It has been prepared in accordance with International Financial Reporting Standards and IFRS interpretations Committee (IFRS IC) interpretations as adopted by the United Kingdom ("IFRS") and the policies stated elsewhere within the Financial Information. No comparative figures have been presented as the Company Financial Statements covers the period from incorporation on 24 April 2025 to 31 October 2025.
This special purpose Financial Information is presented in Sterling, which is the Company's presentational currency and has been prepared under the historical cost convention.

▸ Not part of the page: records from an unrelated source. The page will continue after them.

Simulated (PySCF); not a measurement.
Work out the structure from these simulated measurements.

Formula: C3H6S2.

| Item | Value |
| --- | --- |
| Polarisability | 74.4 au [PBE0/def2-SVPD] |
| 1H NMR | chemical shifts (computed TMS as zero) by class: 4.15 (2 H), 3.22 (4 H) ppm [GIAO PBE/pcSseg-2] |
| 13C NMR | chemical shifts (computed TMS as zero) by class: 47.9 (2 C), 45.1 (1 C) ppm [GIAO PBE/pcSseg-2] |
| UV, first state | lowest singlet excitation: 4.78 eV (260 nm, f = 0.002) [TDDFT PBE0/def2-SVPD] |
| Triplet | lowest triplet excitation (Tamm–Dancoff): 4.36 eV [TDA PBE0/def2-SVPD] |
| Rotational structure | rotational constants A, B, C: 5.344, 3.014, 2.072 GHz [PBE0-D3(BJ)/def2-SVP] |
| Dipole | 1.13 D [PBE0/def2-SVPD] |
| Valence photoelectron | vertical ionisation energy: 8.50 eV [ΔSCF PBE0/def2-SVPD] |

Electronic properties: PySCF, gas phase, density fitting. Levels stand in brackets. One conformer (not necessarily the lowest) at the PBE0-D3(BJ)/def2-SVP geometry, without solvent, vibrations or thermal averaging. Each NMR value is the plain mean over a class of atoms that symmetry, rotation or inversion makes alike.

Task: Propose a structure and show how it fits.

Standards and interpretation issued and not yet effective during the reporting period:
| Standard | Impact on initial application | Effective date |
| Amendments to IFRS 9 and IFRS 7 - Classification and Measurement of Financial Instruments | These amendments clarify the classification of financial assets with ESG-linked features and settlement via electronic payments. | Annual periods beginning on or after 1 January 2026 |
| Annual Improvements to IFRS Accounting Standards - Volume 11 | Includes minor amendments to IFRS 1, IFRS 7, IFRS 9, IFRS 10, and IAS 7. | Annual periods beginning on or after 1 January 2026 |
| Amendments to IFRS 9 and IFRS 7 - Contracts Referencing Nature-dependent Electricity | Changes to the reporting by companies of the financial effects of nature-dependent electricity contracts that are often structured as power purchase agreements (PPAs) | Annual periods beginning on or after 1 January 2026 |
| Amendments to IFRS 18 - Presentation and Disclosure in Financial Statements | IFRS 18, which was published by the IASB on 9 April 2024, sets out significant new requirements for how financial statements are presented, with particular focus on statement of profit or loss, aggregation of information and disclosures relating to management-defined performance measures (MPMs). | Annual periods beginning on or after 1 January 2027 |
| Amendments to IFRS 19 - Subsidiaries without Public Accountability: Disclosures | The new amendment permits eligible subsidiaries to apply reduced disclosure requirements while applying the recognition, measurement and presentation requirements in IFRS Accounting Standards. | Annual periods beginning on or after 1 January 2027 |
Of the other IFRSs and IFRICs, none are expected to have a material effect on future Company financial statements.
- Going concern
The financial statements have been prepared on a going concern basis, which assumes that the Company will continue in operational existence for the foreseeable future.
The Company has based the going concern assumption on a base case, where any proposed transaction does not take place meaning the entity has the ability to meet its working capital requirements from existing cash. The existing cash are sufficient to meet the working capital requirements of the Company going forward when outgoings are reduced to only committed costs. This includes applying mitigation measures to reduce the cost base of the Company. As a result of this the directors believe that the going concern assumption is appropriate.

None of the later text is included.